Well, let me turn it into just slightly a negative direction. We won't stay there too long. But artists, I think, have had this kind of a difficult relationship with the church. I think many of them are drawn to it, and yet at the same time, there's kind of like an uncomfortable thing there. And I've heard you speak about this. What is it about being an artist that is both drawn to, but maybe repelled by, the church?

That's good. Well, I have spoken about this quite a bit, so there's a lot I could say. Artists, I think, tend to be freedom oriented, right? They want to be able to do anything, express anything, say anything. That's kind of part of being an artist, I think. And yet church and faith generally, religion, has inherent limitations to it, right? There are boundaries, both in terms of belief, what's orthodox, what's unorthodox, and even in things like community. To really invest in a church is to limit yourself, to kind of say, “This is my people. I'm going to put down roots here. I'm not going to be this aimless Jack-Kerouac-style wanderer, which artists, I think, tend to like to do. So I think that's why there's sometimes tension, this freedom versus limitations challenge. And yet there's also lots of mutually beneficial things with artists and churches.

Of course, for most of Western civilization’s history, that relationship was explicit in terms of the church as a patron of the arts, churches commissioning artists, some of the greatest works of architecture, the Sistine Chapel, all these things were born out of a healthy relationship between the church and artists.

And I think artists, even if they don't believe in the Bible as truth, find a lot of inspiration there. There's plenty of secular artists out there who can't escape the Bible and Christian imagery in the stories they tell and the art that they produce. So it's a vast, deep repository of inspiration for artists, the Christian story, which is such an epic story.
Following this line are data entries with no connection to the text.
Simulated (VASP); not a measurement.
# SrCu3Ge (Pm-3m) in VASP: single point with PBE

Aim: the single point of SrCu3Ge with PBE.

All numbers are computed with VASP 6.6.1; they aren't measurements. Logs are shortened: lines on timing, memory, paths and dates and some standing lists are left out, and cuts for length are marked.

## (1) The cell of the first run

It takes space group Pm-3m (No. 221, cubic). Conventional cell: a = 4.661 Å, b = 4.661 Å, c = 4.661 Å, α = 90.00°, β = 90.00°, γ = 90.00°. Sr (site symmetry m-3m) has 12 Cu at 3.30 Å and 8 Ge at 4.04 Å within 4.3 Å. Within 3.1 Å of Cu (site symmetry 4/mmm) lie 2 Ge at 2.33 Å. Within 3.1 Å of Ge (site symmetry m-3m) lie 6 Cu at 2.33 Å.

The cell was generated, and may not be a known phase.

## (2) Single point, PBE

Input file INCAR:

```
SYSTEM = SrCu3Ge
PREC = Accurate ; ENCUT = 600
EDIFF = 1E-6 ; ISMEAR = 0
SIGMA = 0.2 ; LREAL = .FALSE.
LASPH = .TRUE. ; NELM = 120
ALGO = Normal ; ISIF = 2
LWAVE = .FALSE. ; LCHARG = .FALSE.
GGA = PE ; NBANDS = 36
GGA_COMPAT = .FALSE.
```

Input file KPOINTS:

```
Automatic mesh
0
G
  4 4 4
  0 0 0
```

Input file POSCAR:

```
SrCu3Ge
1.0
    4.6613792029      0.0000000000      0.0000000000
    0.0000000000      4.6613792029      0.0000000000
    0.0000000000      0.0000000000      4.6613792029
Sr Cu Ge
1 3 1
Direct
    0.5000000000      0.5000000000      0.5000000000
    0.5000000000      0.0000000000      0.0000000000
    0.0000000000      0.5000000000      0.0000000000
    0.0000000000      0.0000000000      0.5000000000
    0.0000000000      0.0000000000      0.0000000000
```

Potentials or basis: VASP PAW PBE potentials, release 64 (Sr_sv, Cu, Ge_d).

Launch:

And then, I think, from the church's point of view, there's so much to be gained from artists and from people who care about beauty. On the practical level, it's nice to have people in your church who care about beauty and how things look and quality and excellence in the worship music and the look and feel of the worship space and all of those things. And it's a shame when I see churches that don't avail themselves of the artisans and the talented artists in their church for those purposes.

But on another level, artists are just good question askers. They're the people in the world who I think are attuned to existence and the wrestles of existence in really profound ways. Sometimes too much, I would say. Sometimes artists, I think, go too far in almost turning the wrestles and the struggles of human existence into an end unto themselves, which is unhelpful. But to the extent that they're good listeners, they're good observers of the human condition, that's a gold mine for the church, I mean for pastors. If I'm a pastor trying to, like, walk someone in my congregation through some area of brokenness or pain in their life, I want to have learned from artists and from storytellers and people in the humanities. I want to have learned things about humanity that I can take to the ministry. So, even for myself, I'm a part-time pastor. I'm a lay elder at my church. So I do a good bit of discipling people and having conversations with people. And I've found it to be such a great asset for me that I'm so immersed in the arts, because every amazing film that I watch teaches me something new about the human condition. It gives me more vocabulary for what it means to be a human in an authentic way. And even if the answers that these films end up giving aren't really great Christian answers, the way that they raise the problems and authentically, honestly depict the challenges is super helpful. And I think Christians can learn a lot from that.

I think the distinction you just made there, that artists tend to want to go in the direction of freedom, and the church, by definition, does indeed draw lines. “This is what we believe. This is truth; this is error.” So there's an inherent danger or tension there. But I love the way you say that we need each other. So the theologian who wants to parse and say, “This is right, this is wrong,” needs the artist to kind of see dimensions within that.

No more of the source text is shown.